Broadway Church
How Do You Experience Prayer?
by Phillip Kroh
Happy new year. This week I am writing talk about the last in four categories of spiritual practice or potential means of spiritual growth, tradition, scripture, reason, and experience. My offering this week for a spiritual discipline in the vein of experience is a personal one, something that I came up with on my own while improvising on similar practices. My offering this week is a type of meditation or prayer that I call consent meditation. It is straightforwardly focused on two things, first cultivating an attitude of prayer in whatever way works best and second focusing my mind and will on offering consent to Christ and God to do what is Good.
This practice developed when considering how and what I should pray about and/or for.
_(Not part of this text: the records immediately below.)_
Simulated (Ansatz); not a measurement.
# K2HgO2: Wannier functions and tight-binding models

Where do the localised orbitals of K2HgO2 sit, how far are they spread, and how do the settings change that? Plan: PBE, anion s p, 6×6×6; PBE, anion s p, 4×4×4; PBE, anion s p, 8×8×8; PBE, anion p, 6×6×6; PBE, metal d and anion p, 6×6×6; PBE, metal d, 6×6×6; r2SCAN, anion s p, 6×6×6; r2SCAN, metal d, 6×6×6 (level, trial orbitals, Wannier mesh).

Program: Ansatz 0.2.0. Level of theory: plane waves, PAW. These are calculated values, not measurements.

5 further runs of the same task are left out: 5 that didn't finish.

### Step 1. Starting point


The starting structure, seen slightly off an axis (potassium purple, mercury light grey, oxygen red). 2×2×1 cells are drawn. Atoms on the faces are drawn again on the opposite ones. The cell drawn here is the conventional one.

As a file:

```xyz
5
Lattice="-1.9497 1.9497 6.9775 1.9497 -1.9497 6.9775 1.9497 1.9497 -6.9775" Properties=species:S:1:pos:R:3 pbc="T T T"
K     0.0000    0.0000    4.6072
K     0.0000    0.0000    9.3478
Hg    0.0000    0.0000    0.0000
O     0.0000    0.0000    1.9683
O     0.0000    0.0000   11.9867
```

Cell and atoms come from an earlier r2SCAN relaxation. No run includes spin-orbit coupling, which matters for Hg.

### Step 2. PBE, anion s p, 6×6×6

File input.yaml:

Praying for something has always felt a bit like wishing with a genie, I may have a solid idea of what I think I am wanting and asking for but oftentimes when we get what we want we find out it isn’t what we thought it would be. Because of my desire to not pray for something that isn’t Good, for a long time the only thing I would pray for is for the wisdom to know what to pray for. But since waiting for perfect wisdom is something of a ridiculous notion, I decided the safest and surest option was to simply make myself mentally and willfully open to God and Christ, assuming that my consent is meaningful which I suspect it may be. As a result, I ended up with consent meditation or prayer where I don’t really pray to God per say, but instead attempt to maintain an attitude of consent so that God and Christ can do with my permission what they will, in effect handing off the need for perfect wisdom and making myself the object of change instead of the agent seeking to cause it through prayer.
Does anything come of the practice? I am unsure. But this week I offer it as a practice that focuses on humbling myself before God and Christ and being open to transformation without having specific ideas myself regarding what kind of transformation is desirable. I can only hope it leads towards the Good.